So, in 1803 he bought a home and property from Thomas Laycock. Sir Henry, an admirer of the 14th century poet Petrach named his cottage after a poem about the Fontaine de Vaucluse near the town L’Isle-sur-la-Sorgue in France.
The house was later purchased by William Charles Wentworth (in 1853). He was a barrister and explorer – one of the colonists who first crossed the Blue Mountains in 1813. He made many structural changes and additions, so it is his house and gardens you visit if you visit Vaucluse House.
Closer to Milk Beach, in fact in the parklands adjacent to it, is Strickland House – originally called Carrara and built in 1854-6 for the first Lord Mayor of Sydney, John Hosking. The name was changed in 1915 when it became a convalescent home for women.
The only reference I can find for the naming of Milk Beach says it was so named at the location of milk deliveries to Strickland House.
VAUCLUSE PEOPLE
In colonial times rich men and men holding important positions built their homes in Vaucluse. While all the Birrabirragel people’s land has long been stolen and extensively built on, still the wealthy flock to Vaucluse. As of 2016 the 2030 post code (which includes Vaucluse) had the 5th highest mean taxable income in Australia ($154,010) – note that that only counts taxable income not accumulated wealth or income for which the tax man does not cometh. The median household weekly income is $2741 (compared with $1486 for New South Wales and $1438 for Australia).

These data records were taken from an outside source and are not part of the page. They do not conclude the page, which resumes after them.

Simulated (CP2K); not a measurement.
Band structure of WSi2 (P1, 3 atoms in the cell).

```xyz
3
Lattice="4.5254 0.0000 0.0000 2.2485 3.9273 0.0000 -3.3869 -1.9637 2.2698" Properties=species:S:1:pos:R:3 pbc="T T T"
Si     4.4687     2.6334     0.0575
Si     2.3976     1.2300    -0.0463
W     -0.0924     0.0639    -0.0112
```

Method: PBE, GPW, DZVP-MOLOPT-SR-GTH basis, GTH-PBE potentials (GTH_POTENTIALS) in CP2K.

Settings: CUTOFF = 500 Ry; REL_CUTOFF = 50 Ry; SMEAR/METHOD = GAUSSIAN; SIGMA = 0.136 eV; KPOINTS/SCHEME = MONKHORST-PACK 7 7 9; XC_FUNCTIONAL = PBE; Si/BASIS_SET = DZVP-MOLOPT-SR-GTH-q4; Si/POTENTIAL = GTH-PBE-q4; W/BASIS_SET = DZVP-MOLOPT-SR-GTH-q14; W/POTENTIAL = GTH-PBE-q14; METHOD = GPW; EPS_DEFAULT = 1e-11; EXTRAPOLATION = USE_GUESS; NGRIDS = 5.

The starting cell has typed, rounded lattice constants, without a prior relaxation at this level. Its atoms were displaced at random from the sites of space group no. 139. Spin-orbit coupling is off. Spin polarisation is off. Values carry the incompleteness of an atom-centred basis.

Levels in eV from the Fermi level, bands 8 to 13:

On the 2016 census night 9,337 people called Vaucluse home. Of these 25, or 0.3%, identified as being of Aboriginal and/or Torres Strait Islanders heritage. (As compares to 2.9% of residents of New South Wales and 2.8% of all Australians.) These 25 people had a median household income of $2550 or $191 less than their non-Aboriginal neighbours, which over 52 weeks would be $9,932 less per year. But that $2550 is twice the average of Aboriginal and Torres Strait Islanders in NSW ($1214) and Australia more generally ($1203).
Most Vauclusians are Australian born (57.5%) though for nearly half (48.3%) both parents were born overseas. Those born overseas themselves hail from South Africa (7.8%), England (5.2%), China (2.3%), New Zealand (1.9%) and Israel (1.4%).
Vaucluse is probably one of very few suburbs in all of Australia where the most common response about religious identification is Judaism at 23.2% followed by No Religion 22.6%, Catholic 19.8% and Anglican 11.5%. Across the state of NSW 0.5% people identified as Jewish and in Australian 0.4%.
VAUCLUSE POLITICS
Milk Beach is in the Local Government Area of Woollahra, the State electorate of Vaucluse (Gabrielle Upton, Liberal) and the Federal Division of Wentworth (Malcolm Turnbull, Liberal).
In the recent national postal poll on same sex marriage 81% of Wentworth voters were in favour (compared with 62% nationally).
MILK BEACH LOCATION
Milk Beach is 13.7 kilometres (8.5 miles) from home.